The 5 Hidden Benefits of Cloud-Native
AWS consumption now exceeds that of Coca-Cola. Netflix made headlines this month when word got out that it's going multi-cloud, leveraging some of GCP's artificial intelligence capabilities. Microsoft's stock just beat the street and hit an all-time high, fueled by the 93 percent quarterly growth of Azure. And Pivotal, or PVTL, just listed on the NYSE.
There is no denying it: The world is trending toward the cloud, and organizations big and small are somewhere on their journey toward becoming cloud-native.
For simplicity's sake, I'll define cloud-native as the complex digital transformation of an organization to leverage microservice architectures and host its scalable solutions in either a public cloud or an on-premise private cloud. For argument's sake, I'll advocate that it also includes a lean product strategy, agile methodologies, and the modern software engineering practices of continuous integration and deployment.
Organizations and teams make the move to cloud-native for many reasons: necessity, the pain associated with traditional IT operations' ticketing processes, the "old way" not working, speed, cost, new capabilities, and changes in IT leadership.
Although cloud vendors appropriately highlight speed, broader capabilities, and scalability, there is another set of often overlooked benefits that cloud-native organizations achieve.
1. Sleeping better at night
One benefit of cloud-hosted applications is the addition of a managed platform as a service. If a server goes down, it self heals and restarts. Additionally, patching, credential rotations, and frequently scheduled restarts make it significantly more secure than a server that hasn't been restarted in weeks/months and is patched manually on a "when we can get to it" schedule.
The net benefit of leveraging cloud platforms: Being less susceptible to security vulnerabilities and less likely to show up in the news as the one responsible for the latest massive security breach. If your systems are patched and restarted regularly, your hackers are losing. Ultimately, you sleep better knowing a platform — in which others are investing millions — is managing your applications for you.
2. Getting your weekends back
It's 2018, and a large segment of the enterprise is still deploying applications on a quarterly release schedule over the holidays and weekends. Cloud platforms and a culture of DevOps allow cloud-natives to push blue-green deployments during the middle of a weekday, with no customer downtime. The real crime in "our application is down for maintenance from 6:00 p.m. Friday to 3:00 a.m. Sunday" isn't the fact that the customer is locked out (although that's a shame, too), it's that your employees just lost their weekend.

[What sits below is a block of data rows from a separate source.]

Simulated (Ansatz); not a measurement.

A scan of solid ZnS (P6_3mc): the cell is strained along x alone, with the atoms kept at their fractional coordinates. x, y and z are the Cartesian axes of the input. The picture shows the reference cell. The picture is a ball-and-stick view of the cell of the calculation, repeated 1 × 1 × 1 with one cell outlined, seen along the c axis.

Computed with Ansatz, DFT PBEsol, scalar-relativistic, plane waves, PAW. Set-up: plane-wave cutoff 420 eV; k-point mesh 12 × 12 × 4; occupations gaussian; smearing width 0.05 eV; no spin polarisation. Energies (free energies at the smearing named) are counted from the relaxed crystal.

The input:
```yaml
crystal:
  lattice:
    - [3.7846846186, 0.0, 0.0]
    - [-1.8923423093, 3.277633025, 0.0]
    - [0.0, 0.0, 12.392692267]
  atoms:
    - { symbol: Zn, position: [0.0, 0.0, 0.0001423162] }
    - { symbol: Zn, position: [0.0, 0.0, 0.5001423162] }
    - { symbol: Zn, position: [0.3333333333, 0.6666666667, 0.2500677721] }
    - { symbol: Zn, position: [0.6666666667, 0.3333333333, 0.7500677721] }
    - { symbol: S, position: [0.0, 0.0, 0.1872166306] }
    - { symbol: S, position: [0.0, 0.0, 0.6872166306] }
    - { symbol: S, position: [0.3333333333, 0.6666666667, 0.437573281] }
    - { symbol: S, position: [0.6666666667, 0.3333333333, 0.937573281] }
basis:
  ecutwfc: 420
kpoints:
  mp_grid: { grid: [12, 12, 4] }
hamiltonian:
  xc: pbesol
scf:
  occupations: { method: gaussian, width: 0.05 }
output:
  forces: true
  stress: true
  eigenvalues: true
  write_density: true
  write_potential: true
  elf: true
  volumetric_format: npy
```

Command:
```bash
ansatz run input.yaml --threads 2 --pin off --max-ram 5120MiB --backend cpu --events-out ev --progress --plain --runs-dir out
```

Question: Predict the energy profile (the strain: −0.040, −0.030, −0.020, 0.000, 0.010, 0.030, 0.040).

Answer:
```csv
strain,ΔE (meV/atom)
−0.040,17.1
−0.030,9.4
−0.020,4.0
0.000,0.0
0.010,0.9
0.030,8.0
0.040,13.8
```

I've put together weekend deployment schedules before, and I've done validation testing overnight on Saturdays. And Sundays. And holidays. But I've had a lot more fun barbecuing or off-roading in my Jeep on weekends now that we can deploy financial applications even at 3:00 p.m. on a Friday without customer downtime. Don't overlook the value of giving your employees their weekends back.
3. Keeping your employees engaged
When you remove the operations grunt work that application developers find annoying, they get to focus on doing what they signed up to do: write application code. When developers are writing business logic, the obvious benefit is delivering more business and customer value for less cost. Equally significant is the increased engagement level of your developers — letting them do what they want to do.
Sitting opposite the application developers are the IT operations folks. Do you think they like forcing application developers to open tickets and telling their customers, "We'll get you that server/environment about five months from now"? Modern cloud platforms, such as Pivotal Cloud Foundry, allow operations folks to manage their enterprise cloud platform as a product; they can also focus on automating their offerings, giving applications developers the opportunity to deploy and spin up applications in minutes. And no more tickets. Everyone wins.
4. Increasing retention rates
Historically, a developer writes a product or application and then has to maintain it forever because he or she is the only person who understands how it works. This is known as the "superhero developer syndrome." It is quite foreseeable (although, all too often, a surprise) that at some point this person will want to do something new. Unfortunately, there is no ideal person to transition that project to because of the learning curve. Naturally, feeling trapped, the developer looks outside the organization to fulfill desires of doing something new.
The cloud-native practice of pair programming and using consistent development frameworks across multiple teams reduces the reliance on an individual superhero developer and spreads the knowledge capital across a broader array of developers. This permits more movement of development team members and enables them to find new, engaging work within other parts of the organization without needing to seek an exit.
5. Giving customers more features at once
Typically, monolithic applications often take a long time to deploy, causing a frustrating customer outage. Less obvious is that their single, massive codebase becomes a bottleneck when large groups of developers are trying to push their respective changes. Merge conflicts and delays are commonplace. Monolithic organizations and teams are given the option of decreasing team sizes or having developers sit on their hands while the codebase conflicts are resolved. The net impact is reduced feature throughput.
Although microservice architectures are not perfect or a cure-all, they undoubtedly enable more streams of progress at a single time. Whereas we once had to build an application linearly, we can now have multiple small, empowered teams focusing on a single piece of the experience, without regard to what another team is doing. The result? Developer efficiency increases and your customers get more features.